December 2017 Development Update

Hello everyone to our heavily delayed December post. Even though we’re quite late with this one due to lack of time, we wish you all a happy new year! Much has happened during the winter holidays, so read on to see what’s new.

What happened in the last month

The work on the input overhaul branch is almost complete and needs some more polish to finalize the API before we will merge it into the development trunk. In addition, we started to add a mapping table for known devices to have them work as expected. For other devices, the mapping is provided by the device driver with the help of some heuristics to detect the device type. Currently the input overhaul is still in heavy development and API changes will occur, though for those who are interested in testing it, sample applications are available and some manual entries with more or less accurate instructions have been created and will be finalized as soon as the API is stable.
Some long-standing bugs with the multithreaded pipeline were finally resolved. These issues caused deadlocks that occurred whenever geometry data was being manipulated on another thread, or when shadows were enabled using the automatic shader generator; as such, they were a significant barrier that prevented the multithreaded pipeline from being useful for some applications. However, more testing is needed before we can be completely confident that all the threading issues are resolved.
On macOS, it is now possible to get an offscreen rendering buffer without opening a window. This lets you render to a buffer on a headless mac server, which can be useful for plenty of things. Aside from scientific simulations where no immediate output is necessary or even desirable, another example is to send a frame rendered by Panda3D over a socket or network to display it elsewhere. This technique is used in the BlenderPanda project to render a Panda3D frame into a Blender viewport and thereby get a live display of how a model will look when used with the engine.

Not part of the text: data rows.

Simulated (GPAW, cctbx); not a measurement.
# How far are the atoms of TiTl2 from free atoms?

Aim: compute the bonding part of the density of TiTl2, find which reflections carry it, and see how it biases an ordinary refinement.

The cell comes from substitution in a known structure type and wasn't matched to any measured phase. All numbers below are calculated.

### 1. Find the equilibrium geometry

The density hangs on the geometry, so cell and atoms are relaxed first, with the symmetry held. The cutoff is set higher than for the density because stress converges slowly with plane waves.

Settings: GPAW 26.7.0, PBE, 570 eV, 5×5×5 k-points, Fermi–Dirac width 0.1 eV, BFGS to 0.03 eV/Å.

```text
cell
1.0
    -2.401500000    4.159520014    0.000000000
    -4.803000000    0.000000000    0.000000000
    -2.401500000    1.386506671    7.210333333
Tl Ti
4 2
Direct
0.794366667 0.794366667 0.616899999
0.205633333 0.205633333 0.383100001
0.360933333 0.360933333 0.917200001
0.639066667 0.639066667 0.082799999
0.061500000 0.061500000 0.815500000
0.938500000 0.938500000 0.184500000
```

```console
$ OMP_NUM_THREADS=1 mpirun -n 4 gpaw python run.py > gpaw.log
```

Looking into the crystal ball

In the coming months some of the newly developed features (input-overhaul, deploy-ng) will be polished off and merged into the master branch of panda3d. More work is also planned on the introduction of a new physically-based material model as well as support for the glTF 2.0 format. Stay tuned for more updates!

One thought on “December 2017 Development Update

  1. Physically-based rendering and materials have been around for few years now and should have been the priority for Panda developers.
    This and the lack of iOS and Android deployment made Panda both visually inferior as well as limiting in market accessibility.
    I mentioned years ago that better shaders and mobile support should have been top priority but my suggestions were brushed off with the reasoning that they should be an addon rather than part of the engine and the abused phrase in many foss projects that “you can code it yourself”. Fast forward to 2018 and many users I knew and myself had to migrate to other engines. Sad really, as didn’t have to happen. Even with CMU abandoning the engine it could still be far better off than how it is. The proof is right there, ask 10 game developers if they have heard about Panda, see how many if any will say yes. Don’t want to discourage anyone or start an argument but maybe this time you guys will look at this from our perspective and maybe start 2018 differently.